Professor Verlyn Flieger was a guest of honor at MidMoot 3.  She didn’t give a formal lecture. Rather, she engaged us in a conversation about editing.  Her stories were fascinating insights into a world about which I know nothing.  Except for what Christopher Tolkien puts into the History of Middle Earth series, but of course he’s a unique case.

She consults with Christopher Tolkien frequently. Her general rule is to write down what’s on the page; let the reader decide what JRRT meant. But you can’t do that when what’s on the page is meaningless.  For instance, what if JRRT numbered the paragraphs of a lecture, but then presented them out of numerical order?
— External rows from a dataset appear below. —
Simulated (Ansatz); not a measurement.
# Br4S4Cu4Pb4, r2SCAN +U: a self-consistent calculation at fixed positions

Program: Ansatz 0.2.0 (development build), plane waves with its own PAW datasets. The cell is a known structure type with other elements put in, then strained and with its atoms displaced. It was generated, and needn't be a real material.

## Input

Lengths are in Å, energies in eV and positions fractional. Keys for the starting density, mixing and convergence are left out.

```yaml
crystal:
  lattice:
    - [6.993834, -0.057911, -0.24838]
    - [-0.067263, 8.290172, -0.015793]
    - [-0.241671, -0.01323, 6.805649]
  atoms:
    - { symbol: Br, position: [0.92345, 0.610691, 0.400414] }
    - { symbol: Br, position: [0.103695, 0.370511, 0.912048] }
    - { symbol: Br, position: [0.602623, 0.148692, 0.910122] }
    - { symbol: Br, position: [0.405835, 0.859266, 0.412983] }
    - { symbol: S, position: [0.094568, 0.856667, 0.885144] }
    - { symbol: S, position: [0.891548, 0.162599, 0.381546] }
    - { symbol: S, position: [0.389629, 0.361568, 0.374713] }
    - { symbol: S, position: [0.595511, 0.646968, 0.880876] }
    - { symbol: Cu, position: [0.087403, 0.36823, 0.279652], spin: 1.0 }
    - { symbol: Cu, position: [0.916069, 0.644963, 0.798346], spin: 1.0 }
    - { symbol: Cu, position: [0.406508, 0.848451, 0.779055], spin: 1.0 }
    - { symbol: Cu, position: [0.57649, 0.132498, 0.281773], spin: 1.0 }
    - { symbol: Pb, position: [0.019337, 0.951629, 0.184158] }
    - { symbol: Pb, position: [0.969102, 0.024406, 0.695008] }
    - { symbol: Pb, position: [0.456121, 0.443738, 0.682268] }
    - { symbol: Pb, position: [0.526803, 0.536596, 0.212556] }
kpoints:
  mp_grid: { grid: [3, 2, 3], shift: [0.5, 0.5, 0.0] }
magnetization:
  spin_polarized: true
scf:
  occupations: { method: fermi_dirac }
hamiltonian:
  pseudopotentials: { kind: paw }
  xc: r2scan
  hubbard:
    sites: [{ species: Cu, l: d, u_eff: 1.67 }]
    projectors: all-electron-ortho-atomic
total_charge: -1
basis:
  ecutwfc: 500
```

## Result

Tolkien’s legendarily bad handwriting is famous.  To me it’s an amusing anecdote.  To Prof. Flieger, it’s an endless challenge.  Many other things I thought I knew about J.R.R. Tolkien turn out to come from scribbled marginal notes.  If there are several versions, and only one of them has such a note, and it’s not the most recent version, do you include it?  What if the note is an IOU the author wrote to himself, to fix something later.  Do you fix it?

One thing I found amusing is that if you write a book that’s good enough to be translated into other languages, those are opportunities to fix things you missed. She called out the Dutch translator in particular for catching things that are inconsistent among editions. (Sometimes Dutch scholars scare me.)

We spent some time discussing “Faërien drama”. It’s a phrase from “On Fairy-Stories”. Nobody really knows what JRRT meant by that concept. (perhaps It’s a Wonderful Life?) It came up a few other times in our discussions.

Verlyn Flieger’s next project is editing Tolkien’s “Lay of Aotrou and Itroun“. It was published in a journal that promptly went belly-up, so it’s been hard to find for the last 70 years.  That has one big advantage: JRRT wrote it out legibly. Apparently it will be printed in facsimile, which will be interesting.